Salmon and Wine

Pairing Salmon and Wine Offers A Number of Choices

I have to admit that I’ve been dreading this post more than virtually any other one. I hate Salmon. No… wait a minute. Hate isn’t strong enough a word. I despise Salmon. I loathe it more than almost any other food with the possible exception of any kind of liver, and calling liver food is a stretch. I generally dislike anything fishy which pretty much rules out fish…no big surprise there but Salmon is an especially strong, fishy fish so its near the top of the “would only eat if it was a choice between eating it and starving” list. It doesn’t matter if it is smoked, grilled, poached, baked or raw. That fish flavor is overpowering. So why the dissertation on my hatred of a food?  This is the first food and wine pairing post where I just plain didn’t like the food which makes offering my own advice on pairing wine difficult. On our other food and wine pairing posts, I rely on my intuition and tastes as well as reading what others think are good food and wine combinations. Occasionally, I disagree with the generally purveyed suggestions like I did with the Filet Mignon post. However, with Salmon, all I can do is summarize the collective wisdom of others because I am not going to eat this stuff. There’s a lot of things I’ll do for our readers but eating Salmon isn’t one of them.
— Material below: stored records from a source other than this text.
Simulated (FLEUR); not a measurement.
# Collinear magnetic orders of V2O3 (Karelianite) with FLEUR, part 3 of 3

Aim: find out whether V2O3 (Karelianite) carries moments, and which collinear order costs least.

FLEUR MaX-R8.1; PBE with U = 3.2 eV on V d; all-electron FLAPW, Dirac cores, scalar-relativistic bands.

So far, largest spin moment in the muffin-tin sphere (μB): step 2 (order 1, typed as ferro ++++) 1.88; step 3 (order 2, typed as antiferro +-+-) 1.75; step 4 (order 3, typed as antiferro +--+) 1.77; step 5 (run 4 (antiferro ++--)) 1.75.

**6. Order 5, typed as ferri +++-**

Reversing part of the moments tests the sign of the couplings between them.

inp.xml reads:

Pairing wine with Salmon does offer an intriguing array of choices. It is fish so assuming that there isn’t a sauce that you need to match, a full bodied white is one of the best accompaniments to it. Chardonnay is probably the most common to American tasters but Viognier or a white Rhone style blend of Marsanne, Roussanne, Viognier etc also would work nicely. For a little lighter style of wine look to a Pinot Gris or Pinot Grigio (same varietal but made in different areas so Pinot Grigio tends to be a little lighter and crisper). If you are a hardcore red wine fan and you want to pair a wine with salmon, look for lighter red wines like Pinot Noir or a Dolcetto. If you still want something a little stronger, a Grenache would also work because it is lighter in tannin. If you are looking for something different still, try any red wines with light tannins and you likely won’t be disappointed.